For which $(k,t)\in\mathbb Z^2\times\mathbb Z$ does there exist $(v,s)\in\mathbb Z^2\times\mathbb Z$ so that $|v|^2=s^2\neq0$ and $v\cdot k+st=0$? I do not care what the solutions $(v,s)$ are but only whether they exist or not.
This is what I have found out about existence of solutions $(v,s)\in\mathbb Z^2\times\mathbb Z$ to the system $$ \begin{cases} v_1^2+v_2^2=s^2\neq0\\ v_1k_1+v_2k_2+st=0 \end{cases} $$ in terms of $(k_1,k_2,t)$:
- If $t=0$ and $k=0$, there is a solution.
- If $|t|=|k_1|$ (or $|t|=|k_2|$), there is a solution: Take $s=-t$ and $v=(k_1,0)$ (or $(0,k_2)$).
- If $t=0$ and $|k|$ is integer, there is a solution: Take $s=|k|$ and $v=(k_2,-k_1)$.
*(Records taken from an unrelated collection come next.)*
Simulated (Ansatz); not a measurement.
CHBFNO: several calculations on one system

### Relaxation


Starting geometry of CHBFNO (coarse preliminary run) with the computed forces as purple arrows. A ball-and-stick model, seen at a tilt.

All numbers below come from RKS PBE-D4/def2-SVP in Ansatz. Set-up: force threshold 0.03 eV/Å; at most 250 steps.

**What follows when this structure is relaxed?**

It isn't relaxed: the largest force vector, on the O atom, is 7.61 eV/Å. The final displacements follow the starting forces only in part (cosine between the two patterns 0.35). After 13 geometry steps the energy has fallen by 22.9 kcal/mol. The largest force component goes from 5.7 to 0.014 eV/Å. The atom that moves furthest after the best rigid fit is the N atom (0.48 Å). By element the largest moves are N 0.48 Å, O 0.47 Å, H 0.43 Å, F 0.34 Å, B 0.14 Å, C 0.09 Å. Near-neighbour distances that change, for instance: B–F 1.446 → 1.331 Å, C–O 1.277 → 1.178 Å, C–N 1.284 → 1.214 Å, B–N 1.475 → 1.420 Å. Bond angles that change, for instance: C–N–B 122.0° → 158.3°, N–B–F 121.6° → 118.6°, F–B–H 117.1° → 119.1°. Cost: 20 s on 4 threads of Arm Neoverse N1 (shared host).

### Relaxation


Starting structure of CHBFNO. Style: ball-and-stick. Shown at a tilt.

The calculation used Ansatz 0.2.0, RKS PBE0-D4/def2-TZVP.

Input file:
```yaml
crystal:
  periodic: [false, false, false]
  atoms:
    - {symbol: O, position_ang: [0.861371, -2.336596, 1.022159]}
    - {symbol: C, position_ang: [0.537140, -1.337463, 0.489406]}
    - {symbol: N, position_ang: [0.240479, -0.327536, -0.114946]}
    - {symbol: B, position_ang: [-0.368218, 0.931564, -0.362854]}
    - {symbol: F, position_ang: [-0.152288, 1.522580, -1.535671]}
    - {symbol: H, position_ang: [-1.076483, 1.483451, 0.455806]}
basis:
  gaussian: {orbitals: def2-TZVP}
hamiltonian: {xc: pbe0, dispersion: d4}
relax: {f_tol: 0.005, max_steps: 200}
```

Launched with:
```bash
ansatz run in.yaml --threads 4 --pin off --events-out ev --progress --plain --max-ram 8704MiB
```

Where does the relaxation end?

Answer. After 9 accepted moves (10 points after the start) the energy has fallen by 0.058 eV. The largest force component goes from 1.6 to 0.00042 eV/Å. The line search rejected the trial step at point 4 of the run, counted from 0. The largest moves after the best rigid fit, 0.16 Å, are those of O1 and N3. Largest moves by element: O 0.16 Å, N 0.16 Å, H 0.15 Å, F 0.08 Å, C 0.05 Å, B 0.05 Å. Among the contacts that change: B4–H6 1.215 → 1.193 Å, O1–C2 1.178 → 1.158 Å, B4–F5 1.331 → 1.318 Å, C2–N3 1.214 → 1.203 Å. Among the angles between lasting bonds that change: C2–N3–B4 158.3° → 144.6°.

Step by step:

- If $t^2=k_1^2+k_2^2$, there is a solution: Take $s=-t$ and $v=k$.
- If $t^2>k_1^2+k_2^2$, there is no solution: Suppose there is a solution $(v,s)$. Then $s=at$ for some $a\in\mathbb Q\setminus\{0\}$. Then $$ |t|^2=|a^{-1}st|=|a|^{-1}|v\cdot k|\leq|a|^{-1}|v||k|=|a|^{-1}|s||k|=|t||k| $$ and so $|t|\leq|k|$.
- I have looked at some examples not covered by the previous ones using Mathematica. These values of of $(k,t)$ give solutions: $(0,5;3)$, $(0,13;5)$, $(0,13;12)$. These do not: $(2,4;1)$, $(3,4;2)$, $(3,5;2)$, $(4,5;3)$, $(2,3;1)$, $(0,4;2)$, $(0,5;2)$.
These observations lead me to a conjecture, but I am far from convinced about it or able to prove it:
There is a solution for $(k,t)\in\mathbb Z^2\times\mathbb Z$ if and only if at least one of the following holds:
- $t=0$ and $|k|$ is integer.
- $t^2=k_1^2+k_2^2$.
- $k_1=0$ and $\sqrt{k_2^2-t^2}$ is integer.
- $k_2=0$ and $\sqrt{k_1^2-t^2}$ is integer.
The reason I want to know this is that a function on the torus $\mathbb T^3=\mathbb R^3/\mathbb Z^3$ turns out to satisfy a property I am interested in if and only if the Fourier transform vanishes for all $(k,t)\in\mathbb Z^2\times\mathbb Z=\mathbb Z^3$ that satisfy the above property. Unfortunately I have no experience with non-linear Diophantine systems and my searches have not lead to much insight.